Tom Paine once said to me: “You’re a social conservative, aren’t you?” I didn’t think it an accusation at the time but now I’m not so sure. He’s completed a survey about attitudes in U.S. party-political terms – yes, just a bit of fun on a Bank Holiday weekend – and comes out strongly socially leftist and strongly economically conservative.
I replied [basically in these words]:
Tom, I just took the survey and it is c***, excuse my French.
I challenge the survey as being of a leftist mindset. It throws people way over to the right on a linear chart, asking only a few brief questions and thinking itself very clever for being able to discern attitude on that.
There were so many issues it did not ask about but assumed that if you were, say, against gay marriage, then you were an extremist on the right. It did not explore nuances in other areas or how you might be more liberated on other things, for example that you discerned between adults and children in your responses.
A conservative produced survey would have done that. On the other hand, it went into nuances when I answered again, this time as a “liberal”.

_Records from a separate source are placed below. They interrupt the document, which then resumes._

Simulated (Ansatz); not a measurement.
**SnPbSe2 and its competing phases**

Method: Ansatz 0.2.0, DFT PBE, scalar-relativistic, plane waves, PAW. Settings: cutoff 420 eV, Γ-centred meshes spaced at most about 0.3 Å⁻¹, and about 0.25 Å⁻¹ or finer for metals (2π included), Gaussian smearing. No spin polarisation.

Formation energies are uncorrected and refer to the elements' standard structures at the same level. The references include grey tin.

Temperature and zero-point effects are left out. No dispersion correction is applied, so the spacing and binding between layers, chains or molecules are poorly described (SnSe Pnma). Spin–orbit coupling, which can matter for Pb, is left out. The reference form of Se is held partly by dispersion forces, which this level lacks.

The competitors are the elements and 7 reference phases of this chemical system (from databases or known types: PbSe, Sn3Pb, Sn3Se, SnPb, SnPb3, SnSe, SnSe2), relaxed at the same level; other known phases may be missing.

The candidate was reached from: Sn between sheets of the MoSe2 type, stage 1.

My views are no different to what people in the 50s had on key points – i.e. centrist – or another way to put it is that my views are mainstream within a properly functioning society and the Political Compass survey in fact puts me there.
So what has changed is society’s falling away and this survey is a product of what [is] assumed, [a priori].
It was a shoddy survey, in that, say on that gay rights matter, where there are no in-between positions and you’re either for it in principle or agin it – when you’re agin it, it’s recorded as an extreme right view. When you are for, it’s ameliorated in terms of other views you’ve expressed, i.e. it’s a sum total of responses which counts.
Plus it takes no account of shades of meaning. For example, it mentions Tea Party in the later explanatory charting but is heavily weighted towards two-party. Tea Party are low-tax and so, in the simplistic view of the survey writers, that means over on the right. The nuances are reserved for the left.
And more than that – it has Tom come out as a dangerous communist and me as a dangerous rightist but in so many ways he and I are similar in view, e.g. on libertarianism for adults, minus the one issue of gay “marriage”.
Even worse is that it presents itself as a professional study with an august name but the assumptions and prejudices are so glaring that if firms were to adopt it, say – HR is usually more subtle than this – then it could well be why many of us are marginalized. And that tactic is so in line with the global left today with its PCism and relativism that it’s frightening.
For those who do want to know where they are politically, then this is your survey. It’s not all good, not all bad but it is reasonably accurate if you accept the assumptions you see in the chart. Here’s mine:
… and though I’d like my libertarian credentials to be better, I can’t deny it’s overall accuracy in my case. And it puts me, quite rightly, as a centre-right libertarian. I once asked Timmy Worstall what he was and he said “classic liberal” and perhaps that’s where I am.
Political Compass has an interesting take on the 2012 election, by the way.
On the seriously-flawed Pew again, what it signally failed to take into account was:
1. The presence of Them as the arbiters of politics in the world today – they always were around but perhaps national leaders had more spine back then, who knows?
2. Differentiating between adults and children as a key factor in attitudes – one are people and the other are training to be people. Football leagues don’t rank teams along with their B to D divisions and neither should these surveys.
A more realistic survey today would begin with the assumption that adults will be more traditional with their kids – even libertarians I know are a bit more circumspect with them and yet it doesn’t make those libertarians dangerous extremists so let’s cut that out of it for a start.
Then it would have to include the concept of Statist v Libertarian, which can only be used on the economic chart. Pew conflated economic and social. Therefore it would need at least two surveys, configured differently.
You might say I’m making a mountain out of a molehill – well, that’s what PCists also say – oh why can’t we all just get along in a spirit of peace and harmony – after they’ve just committed one of the greatest acts of discrimination and legerdemain in the history of society.
To say this is making a mountain out of a molehill is like Monty Python’s castle owner saying to the assembled multitude after Cleese has just murdered a dozen wedding guests: “Let’s not bicker over who’s killed who – this is supposed to be a happy occasion.” And to have deliberately f***ed people over, only to say: “You’re very angry aren’t you? You have a lot of hatred inside you?” followed by a twee homily: “I always find it’s best if we live and let live” – that’s a most brickable statement.
Of course we’re angry over the PC legerdemain. Why? It’s like subtle errors in following a compass in the wilds. You get the angle slightly wrong and it doesn’t matter over 50 metres. Over 50 miles, the gap between right and wrong is a gulf.
So a simplistic survey, on the grounds that it is simple, is therefore more readily assumed as true by people because it’s easier to understand and quote and so potentially, the whole of society is running around with false assumptions which conveniently shut out the nuances of life and get a person labelled, after which it’s the devil’s own job to get unlabelled.